Your next question comes from Brad Leonard - BML Capital Management.

Brad Leonard - BML Capital Management

Analyst

You said the new stores are doing 25% better than the company average. Is that on the off-mall stores or the total company?

Robert Alderson

Management

Total company.

Brad Leonard - BML Capital Management

Analyst

Then on the new stores for next year was 30 new stores, was that net or…?

Robert Alderson

Management

No, it’s gross.

Brad Leonard - BML Capital Management

Analyst

Okay and how many closures you’re thinking about?

Robert Alderson

Management

About 15, Brad, that’s kind of what we’re looking at right now. That could move around some. We might renegotiate some of those deals and leave them open for a while or we might more, but that looks like kind of the number from where sit today.

Operator

Operator

Your next question comes from Rob Wilson - Tiburon Research.

Rob Wilson - Tiburon Research

Analyst

Real quick, the tax rate we should for expect next year?

Robert Alderson

Management

It will be a more normalized rate of call it 38.5%-39%.
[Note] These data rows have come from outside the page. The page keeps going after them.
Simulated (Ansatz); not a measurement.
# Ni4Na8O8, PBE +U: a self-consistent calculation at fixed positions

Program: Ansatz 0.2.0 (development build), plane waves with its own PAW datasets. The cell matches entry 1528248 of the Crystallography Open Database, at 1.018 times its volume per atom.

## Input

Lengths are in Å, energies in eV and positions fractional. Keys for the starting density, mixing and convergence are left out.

Rob Wilson - Tiburon Research

Analyst

Robert, you had mentioned something in your prepared remarks about the gift category. Could you expand upon that it sounds like you’ve had a lot of success there?

Robert Alderson

Management

It’s really not anything terribly unusual. Rob, it’s really a return a little bit more to what Kirkland’s has always been prior to the 2005, 2006 and 2007 period, where we got almost, what I thought we were very skewed toward being too exclusively home decor. Our assume, were gift stores before they had any home accents in them and when I came to Kirkland’s in the mid-1980s that’s what we were. We added home accessories in the late ‘80s, and throughout the ‘90s, as we felt like demand warranted, but we’ve always been a very eclectic gift store and it’s not particularly about any particular category of gifts. We just try to find items and products that we feel like the customer will be interested in having and we like from them to be new and different. So we spend a lot of time in the marketplace looking for those things and our group is done a really very good in the last 12 to 18 months of finding those things and presenting them at great prices. So it’s more of a normalizing of Kirkland’s than it is any particular new initiative that we’d never seen or heard of before or that profoundly changed the Kirkland’s concept. It’s really more what the customer expects.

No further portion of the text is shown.